Hacker News new | ask | show | jobs
by jeroenhd 1203 days ago
The semantics are actually operating system and even compiler flag dependent. On macOS you can choose the size of your zero page during build. The numbers I've listed are just the defaults.

Zig UB is not C UB. There is an entire language built on top of it. Just because something behaves a certain way in C, doesn't mean the same thing is true in Zig. Zig is no longer a code generator for C, it has switched to a self hosted compiler a while back. In fact, the language is rapidly progressing to the point where LLVM is a mere optional dependency.

I don't know the semantics around LLVM pointers. I don't see why 0x2 would be invalid, there are plenty of platforms programmed in C(++) that have a flat memory model. It would be quite painful to have a microcontroller where you can't send data to the output pin because LLVM decided that 2 is invalid (but 0 isn't). I've never seen LLVM complain about invalid dereferencing, though, it always ends up doing what the compiler tells it to do as far as I can tell.

Zig pointers will definitely cause UB but most Zig code shouldn't need them. Slices are actually bound checked and should probably be preferred in most cases of pointer arithmetic. Simple pointers can't be increased or decremented so you need to manually go through @intToPtr if you want to do real pointer arithmetic, which is quite unusable.

I haven't used Zig much so I don't know how many Zig semantics are copies of C semantics and how many are translated by the Zig frontend. However, "this is a bad/undefined thing in C so it must be a bad/undefined thing in Zig" is simply not true.

1 comments

I know Zig is not C, that's why I specifically mentioned LLVM. It's fine if Zig has different opinions about UB than LLVM does, but in that case ReleaseSafe builds should not use LLVM, not even optionally. If Zig says some operation is defined, but LLVM says it's undefined, well, LLVM is the one optimizing code so it's LLVM's invariants that matter. Right now it looks like Zig is playing fast and loose with correctness, shoving everything through LLVM but not respecting LLVM's invariants. And hey, if something is observed to segfault under some conditions today on the current version of LLVM, we'll just say segfaults are guaranteed. It's disappointing to see.
A lot of people have the same misunderstanding as you.

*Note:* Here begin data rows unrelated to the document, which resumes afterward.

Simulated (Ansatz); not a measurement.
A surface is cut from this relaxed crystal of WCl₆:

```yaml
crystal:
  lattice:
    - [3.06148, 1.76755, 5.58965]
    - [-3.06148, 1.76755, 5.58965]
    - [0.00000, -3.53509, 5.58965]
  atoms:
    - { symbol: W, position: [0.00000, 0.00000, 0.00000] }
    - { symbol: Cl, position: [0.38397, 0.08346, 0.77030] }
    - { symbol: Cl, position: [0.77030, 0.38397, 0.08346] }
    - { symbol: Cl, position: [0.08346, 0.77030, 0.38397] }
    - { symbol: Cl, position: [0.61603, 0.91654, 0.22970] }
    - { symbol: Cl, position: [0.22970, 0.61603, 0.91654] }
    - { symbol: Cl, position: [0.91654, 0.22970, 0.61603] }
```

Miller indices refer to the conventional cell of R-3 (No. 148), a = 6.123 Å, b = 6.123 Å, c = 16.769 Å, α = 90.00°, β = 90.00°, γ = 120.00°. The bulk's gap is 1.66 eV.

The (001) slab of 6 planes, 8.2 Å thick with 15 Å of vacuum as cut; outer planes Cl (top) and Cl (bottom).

LLVM has rules about what is legal and what is not legal. If you follow the rules, you get well-defined behavior. It's the same thing in C. You could compile a safe language to C, and as long as you follow the rules of avoiding UB in C, everything is groovy.

Likewise, this is how Zig and other languages such as Rust use LLVM. They play by the rules, and get rewarded by well-defined behavior.

Is not one of the LLVM rules, pointers must be valid and have a valid provenance in order to be dereferenced? If 0x2 ends up in a pointer that is dereferenced (or 0x0 in a nonnull pointer), has that rule not been broken? And if the rule is broken, does that not trigger undefined behavior?
I invite you to share a snippet from the LLVM language reference[1] that backs up your interpretation.

I will return the courtesy, with regards to my interpretation:

> An integer constant other than zero or a pointer value returned from a function not defined within LLVM may be associated with address ranges allocated through mechanisms other than those provided by LLVM. Such ranges shall not overlap with any ranges of addresses allocated by mechanisms provided by LLVM. [2]

[1]: https://llvm.org/docs/LangRef.html

[2]: https://llvm.org/docs/LangRef.html#pointer-aliasing-rules

From the same section,

- Any memory access must be done through a pointer value associated with an address range of the memory access, otherwise the behavior is undefined.

- A null pointer in the default address-space is associated with no address.

A null pointer (0x0) is associated with no address, therefore it has no address range. So if you do attempt a memory access (dereference), the behavior is undefined. QED. A naive translation to assembly would indeed segfault on a modern OS, but LLVM's optimizations are free to assume that code path is unreachable and do anything else.

Once the program is in this state, a bug of some kind is unavoidable. I don't take issue with that - what I take issue with is your claim that this behavior is well-defined, because it definitely is not. It would be equally valid for a null dereference to corrupt your program state or wipe your hard disk.

You have already admitted that 0x1, 0x2, etc. are fine. Your remaining argument rests entirely on the incorrect premise that Zig's only option is to lower to LLVM IR using the default address space.